Combining heavy engineering plans with softer natural touches like restoring oyster reefs could make our coastlines more resilient.

Waterfront

Waterfronts are the key to our cities.

In cities, bodies of water have historically had a certain romantic allure. Technological changes in shipping and manufacturing have led to many urban waterfronts evolving from being sites of infrastructure and industry to places where people want to live, play and connect with nature.

That transition has not come without consequence. Over the past several decades, those waterfront residents have experienced increasing storms and floods, with escalating impacts. These storms can sometimes upend vulnerable communities and exact a steep financial and emotional toll.

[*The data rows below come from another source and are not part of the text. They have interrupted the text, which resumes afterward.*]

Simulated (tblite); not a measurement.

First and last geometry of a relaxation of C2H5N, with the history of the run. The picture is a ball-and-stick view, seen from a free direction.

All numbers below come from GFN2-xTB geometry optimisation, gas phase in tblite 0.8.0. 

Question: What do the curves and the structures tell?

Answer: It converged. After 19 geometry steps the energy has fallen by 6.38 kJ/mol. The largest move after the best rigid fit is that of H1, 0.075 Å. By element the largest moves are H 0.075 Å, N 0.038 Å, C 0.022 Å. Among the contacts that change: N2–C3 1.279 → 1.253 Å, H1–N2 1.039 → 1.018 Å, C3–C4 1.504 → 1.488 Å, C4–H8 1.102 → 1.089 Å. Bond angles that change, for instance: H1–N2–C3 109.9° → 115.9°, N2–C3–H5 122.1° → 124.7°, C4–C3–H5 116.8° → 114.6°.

As the current housing crisis across New York City shows, however, there is no shortage of interest nor demand for development. But we must develop smarter — and we must start today. We cannot continue to draw more people to our waterfronts without also embracing adaptive strategies that reduce the risk posed by climate change and provide an opportunity to improve or restore the ecological value to our waterways.

An approach such as this, however, requires a recalibration of the regulatory frameworks and design standards that influence development on the waterfront. Conventional and defensive measures such as sheer seawalls and elevated platforms have been commonly used nationwide to raise sites above rising water levels, thus reducing impacts from storm surges. These methods can indeed be effective in addressing the issue of flood risk locally at an individual property, and in certain instances they may be the best option.

But these approaches have become the most frequent "fix" to waterfront development, even as evidence mounts that they are not always the best solution. While they may be the more frequent solution, they are by no means a surefire solution.

A singular seawall, which can even make a storm more damaging in certain circumstances, will not work for New York City. We knew as much after Superstorm Sandy. Every subsequent major coastal weather event has demonstrated the need for new thinking — especially when that new thinking relies on tried and true lessons from nature.

Instead of an over-reliance on outdated solutions, we can take a hybrid approach informed by both natural and man-made infrastructure.

Coastal hardening strategies can be combined with "softer," albeit heavily engineered solutions to offer multiple lines of defense along the shoreline. Wetlands, salt marshes, tidal flats and oyster beds have the ability to damp wave runup and slow down their retreat, reducing erosion risk and better protecting inland buildings and structures. They also restore habitat and provide conditions for lost species to return.

By taking cues from nature itself, we can rebuild a new form of the coastal defense system we inadvertently destroyed.

By taking cues from nature itself, we can rebuild a new form of the coastal defense system we inadvertently destroyed. Some organizations are already making a significant impact in their city’s mitigation against climate change with this method. The New York City-based organization Billion Oyster Project is restoring oyster reefs across the New York harbor to protect waterfronts from storm damage, using oysters as filtration systems to clean the estuaries.

In Brooklyn, the proposed River Ring development, designed by Field Operations and Bjarke Ingels Group, is designed to lower flood risk to protect more than 500 inland buildings from flooding. It comes with its very own resilient in-water park, includes a public beach, and 3 acres of open space and 3 acres of protected in-water access. It will be open to all New Yorkers and visitors, with the plan intentionally designed to draw the public into the space to engage with their waterfront.

Hunter’s Point South Park in Long Island City, by SWA/Balsley and Weiss/Manfredi with Arup, strategically uses both green and gray shoreline design techniques that include tidal wetlands, planted revetments, sea wall and platform structures — and serves as a great model for coastal development in urban areas by combining resilience, ecological enhancement and public access.

We have the evidence at hand now, we know what to do, but the question is can we actually implement it? A number of organizations and developers seek solutions to our collective climate crisis, and if we don’t move forward with ambitious projects that use smart design standards, there will be no safe waterfront to design for.